Money Saving Testimonials from the Rich and Famous and Made-Up

Recession filling your wallet only with those flies that fly out of a wallet when you are bone-poor in a cartoon? Why not let these successful celebs give you tips on how to stretch those last remaining dollars! Question mark!

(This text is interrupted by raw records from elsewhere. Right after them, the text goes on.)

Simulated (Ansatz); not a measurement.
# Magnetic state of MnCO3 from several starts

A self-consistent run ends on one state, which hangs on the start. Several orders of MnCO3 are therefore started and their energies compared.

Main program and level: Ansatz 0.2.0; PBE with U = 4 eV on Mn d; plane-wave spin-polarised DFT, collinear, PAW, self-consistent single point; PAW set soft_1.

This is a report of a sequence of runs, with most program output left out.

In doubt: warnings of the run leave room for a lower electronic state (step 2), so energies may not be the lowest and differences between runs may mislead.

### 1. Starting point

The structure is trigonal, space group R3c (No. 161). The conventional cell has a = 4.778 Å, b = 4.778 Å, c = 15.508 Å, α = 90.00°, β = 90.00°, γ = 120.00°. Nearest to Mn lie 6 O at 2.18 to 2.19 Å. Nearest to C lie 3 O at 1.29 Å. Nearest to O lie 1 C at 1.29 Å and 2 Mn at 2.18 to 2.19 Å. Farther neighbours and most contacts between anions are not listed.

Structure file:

#3:  “I’m cutting my brothers out of my will! More for Steve!” —Stephen Baldwin

#38:  “I’m saving 26 bucks a day just by poop-milking my own civet!” —Julia Roberts

#26:  “My babyswool socks only need to match the hue of my shirt, not the pattern! Also (#57), the charity I’ve started to feed my perverse sartorial pecadilloes– Shave The Children–  is a wicked awesome tax dodge!” —Mark “Markus Mark” Wahlberg*

#14:  “I replaced my maid, gardener, and preschool teacher with a bag of lye, my grandmother, and a roomba respectively.” —Judd Hirsch

#87:  “I’ve stopped treating my diabetes! Fuzz glass garble pocket!” —Tony Danza

#14A:  “Wait. My coffee table! It’s been dissolved by lye!” —Also Judd Hirsch

#105:  “Fuck Bus Passes– I skitch!” —A Backwards Hat Wearing Al Gore, Trying To Make Enviromentalism Cool

#65:  “Where in the Bible does it say you have to tithe cash? Think Father’s Day– coupons motherfucks! This one is for one free suspension of disbelief. This one is good for a crucifix foot massage and anointing combo pack. This one is for breakfast in bed. Ooh! A Sacrificial Offering! Ask for one firstborn son and get a thirdborn daughter for free! …Hold on to that one.” —The Lady Who Played Helen On Wings

#14B:  “Well that’s ok. My Roomba will pick it up. Oh God!” —Still Judd Hirsch

#43:  “I’ve started bringing my lunch from home.” —Matthew Lillard

Q: Don’t they have craft services on movie sets?

A: Yeah, but we get fired if we eat the merchandise.

#14C:  “Oh God! If only I had understand the concept of respectivity better! Also gardening!” —Disgraced Former “Best Dad in the World” Sweatshirt-Designee Judd Hirsch

 

 

*Mister Wahlberg and his attorneys were quick to add that, ultimately, this is about the devestating affliction that is Juvenile Hirsuiteness, and that “the work we’re doing with those Mexican Werewolf Kids is just as rewarding as my matching First Haircut Z-Cavarrichi and Calvins outfit.”